Students with disabilities have the same right as students without disabilities to receive a free and appropriate public education that promotes their safety and welfare while they learn. This means they have the right to receive an education where they are not:
- injured through dangerous restraints,
- sent home early via informal suspensions, or
- taught by educators who are ineligible to teach in Texas schools.
Read on for more information about these issues and the Governor’s Committee on People with Disabilities’ (GCPD) recommendations for solving them.
Policy Recommendations to the 88th Legislature to Improve Educational Outcomes for Students with Disabilities
Prone and Supine Restraints
Physical restraints are intended to be a last resort when responding to a student’s behavior. They are meant to be used to protect the student when there is risk of imminent harm to the student or others. However, we are seeing more and more school staff rely on these restraints when a student is having a behavior issue. Physical restraints that bring a student to the ground, called prone and supine restraints, restrict breathing and can cause serious bodily injury and death. GCPD recommends amending Title 19 Texas Administrative Code §89.1053 to ban prone and supine restraints.

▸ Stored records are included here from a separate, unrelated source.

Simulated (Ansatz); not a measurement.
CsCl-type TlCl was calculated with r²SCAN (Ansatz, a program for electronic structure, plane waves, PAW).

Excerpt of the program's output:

The Texas Legislature is currently considering HB 133 and SB 1610, relating to prohibiting the use of certain restraints on students enrolled in public schools who receive special education services.
Informal, Undocumented Suspensions, Early Pickups, or Shortened School Days for Students with Disabilities
When a school does not know how to support a child with a disability because of behavior or other issues, the school will often call the parents and request or encourage the parents to pick up their child. These are not documented as official out-of-school suspensions, but they exclude students from the classroom and from other important periods of academic and social interaction with teachers and peers. These early pickups disproportionately impact students with disabilities. See page 26 of GCPD’s Biennial Report for more details. GCPD recommends amending Texas Education Code Sec. 25.0875 to clarify the prohibited use of informal, undocumented suspensions and certain releases of students with disabilities to parents after school-initiated communication.
The Texas Legislature is currently considering HB 773, relating to prohibiting certain releases of a student to the student's parent after school-initiated communication by a school district or open-enrollment charter school.
Cameras in Classrooms
In 2015, the Texas Legislature expanded protection for students with disabilities in public schools by allowing video surveillance in certain special education classrooms. Video recordings have helped to document and verify inappropriate restraints and staff abuse of students with disabilities. Reform and expansion of the cameras in classrooms state law will further empower parents and protect students with disabilities. Improvements in the law are needed because harmful restraints continue to occur and arrests of school employees for attacks and injury of students with disabilities are increasing. GCPD recommends reforming and expanding the use of cameras in classrooms to further empower parents and protect students with disabilities to address harmful restraints and reduce injury of students with disabilities.
The Texas Legislature is currently considering HB 2234, relating to certain policies and procedures for the placement and use of video cameras in certain classrooms including classrooms that provide special education services and SB 776, relating to the required period of retention of video surveillance recordings of special education settings.
Do-Not-Hire Registry
In 2019, the Texas Legislature created the Do-Not-Hire Registry, an official state list of individuals who are ineligible for employment in Texas schools. The purpose of the Registry is to protect the safety and welfare of all students by preventing school districts from hiring teachers and staff after another district terminated them for abusing a student. GCPD recommends improvements to the Registry because the use of abusive restraints, attacks, and injuries to students with disabilities continue to occur.
The Texas Legislature is currently considering HB 4978, related to reports of certain misconduct committed by an employee of a public school, regional education service center, or shared services arrangement and a study by the Texas Education Agency regarding employee misconduct reporting mechanisms.